ON Networks' Proper Ollie
On Networks' 'Proper Ollie'
It seems paradoxical: Find out everything you're doing wrong with your cell phone while in public through a series that can be broadcast on your cell phone? That's like a television series called The Cerebral Damage Brought on by Watching TV. Nonetheless, "Cellphone Etiquette" is the first episode of Proper Ollie, viewable online as well as via iPod and cell phone. And its running time is less than five minutes.
"Nobody is really sure how this new media is going to take off," says Proper Ollie creator Devin Moss. "We're making it so you can learn how to do something in a crunch when you don't have time to surf the net."
What Moss is sure of is his take on this country's manners, or lack thereof, and that his show can help. His first venture into the Internet market is a fast-track integration of courtesy and comedy, wherein an angular metrosexual with a British accent briefs the audience on social skills in everyday life with a dry, slightly sarcastic approach.
"I was doing a pilot that we were going to pitch to the Food Network a year and a half ago," Moss says. "It was on sushi, and I was amazed about how much I didn't know about sushi etiquette. A friend of mine showed me a three-minute Japanese sushi commercial, and it was way over the top. That's how I got the idea for a show about manners."
After selling the rights to ON Networks, where Proper Ollie can be viewed along with other series at www.onnetworks.com, Moss and his Austin-based company, Echo-5 Mike, now produce it here.
"We'd like to capitalize on all the markets for short distribution," he says. "We keep it as short as possible, so they can be squeezed in just about anywhere."

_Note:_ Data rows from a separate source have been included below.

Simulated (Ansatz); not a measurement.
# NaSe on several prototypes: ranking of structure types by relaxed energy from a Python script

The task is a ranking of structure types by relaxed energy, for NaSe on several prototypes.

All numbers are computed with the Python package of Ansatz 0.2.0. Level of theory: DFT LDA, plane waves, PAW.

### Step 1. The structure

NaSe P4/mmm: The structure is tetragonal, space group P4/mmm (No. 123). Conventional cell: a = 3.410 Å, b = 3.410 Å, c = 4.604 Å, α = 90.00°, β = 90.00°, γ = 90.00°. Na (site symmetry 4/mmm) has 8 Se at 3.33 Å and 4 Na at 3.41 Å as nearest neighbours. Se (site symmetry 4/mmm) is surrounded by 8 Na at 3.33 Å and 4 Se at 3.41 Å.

Naturally, a new type of entertainment raises all kinds of questions. Is the world ready for commercial-sized sitcoms? Which form will take off with it first – handhelds or laptops? Has America's attention span really shortened from a typical 30-minute episode length to a mere five?
"There's a lot of buzz and money going into it, but we don't have that data as to whether it has a market yet," Moss says. "The trick is to be very careful about not preaching and deliver it in a comedic format. No one has done this before, so in a way, we're creating the market."